His new goal, after selling the family’s pretty white picket fence house, is to set up shop in a hotel room and strategize the perfect chess game to bring down kingpin Mike Lagana (Alexander Scourby), right-hand man Vince (Lee Marvin), and the legion of corrupt cops who simply follow orders without questioning their acute origins.
Once Bannion’s wife is gone, the film sets up the unlikely ménage between Bannion, Vince, and moll Debby (brilliant Gloria Grahame): the cop needs her help for information, but he finds himself attracted to her state of delusion, thinking he can free her from an addiction to Vince’s money which enables her to ‘shop six days a week and rest on Sundays.’
END OF SPOILERS
Vince’s cruelty is initially inferred, then glimpsed in a bar when he almost breaks the hand of a card shark moll (Carolyn Jones, fresh from House of Wax), but his pure mean streak is showcased in the film’s most vicious moment – spraying Debby’s face with a pot of boiling hot coffee – and sets him up for an inevitable fall, now that his unlikely confidant is armed with full knowledge of his crimes, and revenge.
With the exception of Bannion’s wife – too pure and too much of an ideal to survive in the film’s grim world – all the women in Heat are cleverly manipulative: Debby follows orders but makes derogatory gestures, and dolls out hysterical insults at Vince with virtual impunity, whereas Bertha Duncan (Jeanette Nolan), widow of a corrupt bureaucrat, is able to finagle a fat pension from Lagana through blackmail.
There’s also the almost ludicrously perfect Bannion marriage which oddly feels like a precursor to Brian De Palma’s The Untouchables (1987): there are striking similarities between Det. Bannion and Det. Eliot Ness (Kevin Costner) in terms of their married life, their adoration of an impossible to maintain familial bliss, and the mob’s violent threats against said bliss.
Boehm’s script is a marvel of construction because there’s absolutely no fat: every line refers to material that could easily have been a whole scene, yet additional backstory isn’t necessary, because by keeping scenes tight & lean, the pacing just clips along, adding information, mood, texture, and deeper psychological scars to the characters until the finale where justice is meted out not because of a moral obligation, but blatant self-interest.
Even from the opening scene, a death ignites a selfish act, and no character resists the urge to exploit a situation. It’s that mass of grey through which the characters walk which ensures major and bit parts are memorable, right down to the almost grotesque manager at a car wrecking yard, whose indifference to Bannion’s recent widower status is tempered by his own need to follow orders and preserve his own family’s security.

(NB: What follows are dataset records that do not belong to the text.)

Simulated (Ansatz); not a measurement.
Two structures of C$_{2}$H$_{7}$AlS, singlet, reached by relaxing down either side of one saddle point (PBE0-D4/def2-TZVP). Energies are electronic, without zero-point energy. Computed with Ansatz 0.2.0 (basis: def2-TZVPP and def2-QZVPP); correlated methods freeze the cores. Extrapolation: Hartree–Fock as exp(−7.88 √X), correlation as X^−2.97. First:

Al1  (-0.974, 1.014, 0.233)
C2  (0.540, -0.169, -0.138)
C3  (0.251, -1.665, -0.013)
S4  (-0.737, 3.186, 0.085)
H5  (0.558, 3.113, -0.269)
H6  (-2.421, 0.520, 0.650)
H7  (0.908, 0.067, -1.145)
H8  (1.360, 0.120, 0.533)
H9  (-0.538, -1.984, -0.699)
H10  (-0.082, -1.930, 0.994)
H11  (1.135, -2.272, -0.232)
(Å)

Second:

Perhaps what’s surprising about Lang’s direction is how well he could handle stories outside of an epic narrative when the focus was on latent, bubbling, or pressurized violence. The villains in the film aren’t all black; they’re merely opportunists with vestiges of morality after some implied but never detailed rotten past.
It’s a pity there’s no commentary track to expand on the script, fine details on the film’s themes, the filmmakers’ efforts to subvert the era’s strict censorship rules, and Columbia’s possible influence on the film’s pacing and editing, but even without prior knowledge of any of the film’s elements, Heat will impress any novice filmgoer.
From Columbia’s stance, Heat was just another studio picture, as evidenced by the casting. Ford, having established a compelling tough guy persona in a string of genre outings, was merely dropped into another project with high-level pedigree, including director Lang, and more interestingly co-star Scourby, whom Columbia had recently paired (again as a villain) in the patchwork noir Affair in Trinidad [M] (1952) with Rita Hayworth. (There’s also the sense Lagana’s stately home was repurposed from the mansion set used in Trinidad, as well as the casino in Gilda).
Twilight Time’s Blu-ray features a crisp transfer of the film with both a mono sound mix and a bonus isolated score track with music by Daniele Amfitheatrof, Arthur Morton, and Henry Vars. The included booklet contains a fine mini-essay by Julie Kirgo, who points out Ford’s gift in playing tormented men (of which the apex is probably Ransom!) and the sly connective dialogue, and strategically placed props that pepper the film. The booklet, graced with a striking cover shot, is punctuated by a reproduction of the original poster campaign which dramatizes a non-existent event and non-existent brunette moll in the film – a classic in bullshit studio publicity.
Boehm’s other scripts include Union Station (1950), Violent Saturday [M] (1955), Woman Obsessed [M] (1959) and the sci-fi classic When Worlds Collide (1951). Lang’s remaining crime classics include Human Desire (1954) with Grahame, While the City Sleeps (1956), Beyond a Reasonable Doubt (1956), and his final film, The Thousand Eyes of Dr. Mabuse (1960).
Tidbit of trivia A: if the portrait of Lagana’s mother that graces his mansion looks a week bit familiar, the aged matriarch in question is apparently modeled after actress Celia Lovsky, best known as T’Pau in the Star Trek episode “amok Time” (1967).
Tidbit of trivia B: the basement bar which Bannion revisits at point has the background jukebox playing “Put the Blame on Mame” – a cute in-joke to the bawdy dance number that sends Ford’s thuggish character in Gilda into a rage.